House T&I Committee endorses EU decision to halt aviation emissions tax
March 10, 2014 - LM Editorial
The House Transportation and Infrastructure (T&I) breathed a collective sigh of relief last week, following the European Union’s (EU) reported agreement to reverse its plan to impose a carbon tax on non-EU carriers operating long haul flights in and out of Europe.
The EU’s plan is known as its emissions trading scheme and is designed to impose new emissions taxes on the United States and other nations’ air carriers flying into and out of the EU.
In February 2012 the Wall Street Journal reported that a group of 29 nations, including the U.S., Russia, China, and India, called on the EU to reject the ETS, explaining that they had agreed to adopt a “basket of measures” that permit each nation to choose the actions it finds most effective to counter the ETS.

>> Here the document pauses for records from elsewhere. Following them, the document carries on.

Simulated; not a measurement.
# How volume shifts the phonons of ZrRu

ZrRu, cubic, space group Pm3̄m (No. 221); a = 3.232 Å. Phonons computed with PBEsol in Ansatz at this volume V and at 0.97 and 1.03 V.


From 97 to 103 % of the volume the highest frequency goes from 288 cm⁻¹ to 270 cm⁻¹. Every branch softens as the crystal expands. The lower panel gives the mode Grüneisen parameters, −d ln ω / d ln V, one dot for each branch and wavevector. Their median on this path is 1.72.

The EU ETS was created in 2005. According to the EU, the ETS places a cap—or limit—on the total amount of certain greenhouse gases that can be emitted by the factories, power plants and other installations in the system. Within this cap, companies receive emission allowances, which they can sell to or buy from one another as needed.
This was originally scheduled to take effect for the airline industry on January 1, 2012. The EU maintains that under the ETS at the end of each year a company must either surrender the allowances needed to cover their actual emissions or pay steep fines. And the WSJ report also noted that the ETS has met strong resistance and raised fears of a trade war, with opponents saying it is exceeding its legal authority by imposing emissions charges for flights outside the EU.
“Aviation is a global industry and we are pleased the EU now appears to be focused on working with the international community rather than unilaterally imposing an emissions tax on other nations’ air carriers,” said Transportation and Infrastructure Committee Chairman Bill Shuster (R-PA), Full Committee Ranking Member Nick J. Rahall, II (D-WV), Aviation Subcommittee Chairman Frank LoBiondo (R-NJ), and Aviation Subcommittee Ranking Member Rick Larsen (D-WA), in a statement.
United States-based opposition to the ETS has been clear for some time.
In November, the House T&I’s Committee’s Aviation Subcommittee penned a letter to Department of Transportation Secretary Anthony Foxx, calling on Foxx to protect U.S. aircraft operators from unfairly being subjected to the ETS while a global plan to reduce emissions is being developed.
That agreement was outlined in the letter to Foxx, which the subcommittee said was achieved at the International Civil Aviation Organization (ICAO) in October 2013. This plan is based on the ICAO General Assembly agreeing to develop a global-based mechanism between now and 2016 to reduce aviation emissions, which if agreed to, would take effect in 2020.
The lawmakers added in the letter they maintain the EU’s amendment to the ETS “violates the spirit of the ICAO agreement, as it would unilaterally be applied to portions of U.S. flights to and from the EU.”
Brandon Fried, executive director of the Washington, D.C.-based Airforwarders Association, told LM that the recent change of heart from the EU regarding its plans to not include a carbon tax for flights in and out of Europe is welcomed news.
“The Airforwarders Association views the European Union’s decision to reverse its plans to impose a carbon tax on non-EU carriers operating long haul flights in and out of Europe as a positive development not only for passengers but cargo shippers as well,” said Fried. “The rescinded scheme would have increased costs for our airline partners ultimately raising rates for customers without any significant impact on reversing the climate change problem. A more preferable solution should include all nations together in arriving at a single policy to address this significant issue.”